OAKLAND — When Messalonskee High School’s annual Thanksgiving Dinner first began, about 57 individuals were served a warm meal.

Now, 34 years later, more than 1,300 community members are being served through a tradition started by a local man who wanted to continue giving back to his community after he retired.

Bud King, 96, looks forward to spending the event with the community each year.

“My wife, daughter and I are very civic minded and we like staying involved with the community,” King said. “When I had to retire for health reasons, my wife and I sat down to think of ways to pay back the town of Oakland.”

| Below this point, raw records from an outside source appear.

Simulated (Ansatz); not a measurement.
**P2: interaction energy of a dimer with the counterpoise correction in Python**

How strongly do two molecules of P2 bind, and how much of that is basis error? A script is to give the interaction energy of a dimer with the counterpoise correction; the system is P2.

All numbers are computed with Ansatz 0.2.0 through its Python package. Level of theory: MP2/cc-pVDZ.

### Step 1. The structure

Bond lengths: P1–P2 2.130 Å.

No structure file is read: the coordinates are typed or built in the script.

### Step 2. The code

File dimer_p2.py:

Joining King on Thursday was his daughter, Dru Aslam, 62, and her son, Jai Aslam. While Dru sat with her father and chatted with community members, her son helped deliver meals to families that were not able to attend the dinner in the high school cafeteria.

The meal began around 11 a.m., with guests seating themselves and volunteers delivering meals, drinks and desserts to the tables. Preparing for the dinner is a three-day process, according to Jessica Garten, of Belgrade, who has been volunteering for 15 years.


Cody Curtis, of Skowhegan, carries containers of pie Thursday during the community Thanksgiving meal at Messalonskee High School in Oakland. Morning Sentinel photo by Rich Abrahamson Buy this Photo

“I love coming out every year and seeing our youth helping out,” Garten said. “This is a three-day event for me. It’s amazing, they are the future of this program when we are old and can’t do this anymore.”

Garten and other volunteers spent the day Wednesday preparing 48 turkeys for the Thanksgiving meal. Meals were available both at the cafeteria, for pickup and delivery.

“It’s a family tradition for us. My kids have been volunteering since they were young and now they’re running the kitchen,” Garten said.

Betty Belanger says that this is also a tradition for her and her children: Addison, 7, Isabella, 13, and Gabriel, 11.

“I’ve been doing this since I was in high school. I keep coming back because I love helping people and spending a few hours of the day with familiar faces,” Betty Belanger said.

Volunteers included high school students, alumni, local politicians and community members.


Austin Foss, who graduated from Messalonskee High School in 2015, has been helping out with the event since he was 10.

“My mom heard about it and kept bringing us back,” he said. “It’s good to help out the community and has become a tradition for me.”

“This used to be my old stomping grounds and this is one of the best Thanksgiving events,” said Adrienne Bennett, a candidate for Maine’s 2nd Congressional District. “This is what the holiday is all about. It just warms your heart to see as many volunteers as we have, the local folks coming in and Bud King. The community is so lucky to have him.”

Bennett hopes that the dinner encourages children and teens to continue to give back to the community.

“Seeing the older folks interacting with the younger generation is cool to see, you’re teaching the next generation to give back and how to do so in a community setting and I think that’s something that we’ve lost,” she said. “We’ve lost a sense of community in many places and this brings that back and that warms my heart.”

Mike Perkins has been volunteering at the dinner since it began in 1985. A town councilor and state representative, he looks forward to coming every year and interacting with members of the community.


“A lot of work goes into this and being able to give back is what it’s all about,” Perkins said. “I constantly like to give back and try to help my community. It’s a lot of work, but it’s so much fun.

Perkins began helping out Wednesday with food preparations and last-minute organization. He arrived at 7 a.m. and hit the ground running — gathering supplies and setting tables.

According to Perkins, the food is donated by King and his family. Other supplies, including plates and silverware, are donated by local businesses.

“It’s such a good thing. I’m thankful for the great state of Maine and the awesome people that live here, for the help and volunteers that showed up today, and for the community members that came out,” he said. “The best part about this is that some of these people would otherwise be alone today eating by themselves. But they come out here for a meal and some company so they’re not alone, and that’s what I’m thankful for. This is what it’s all about.”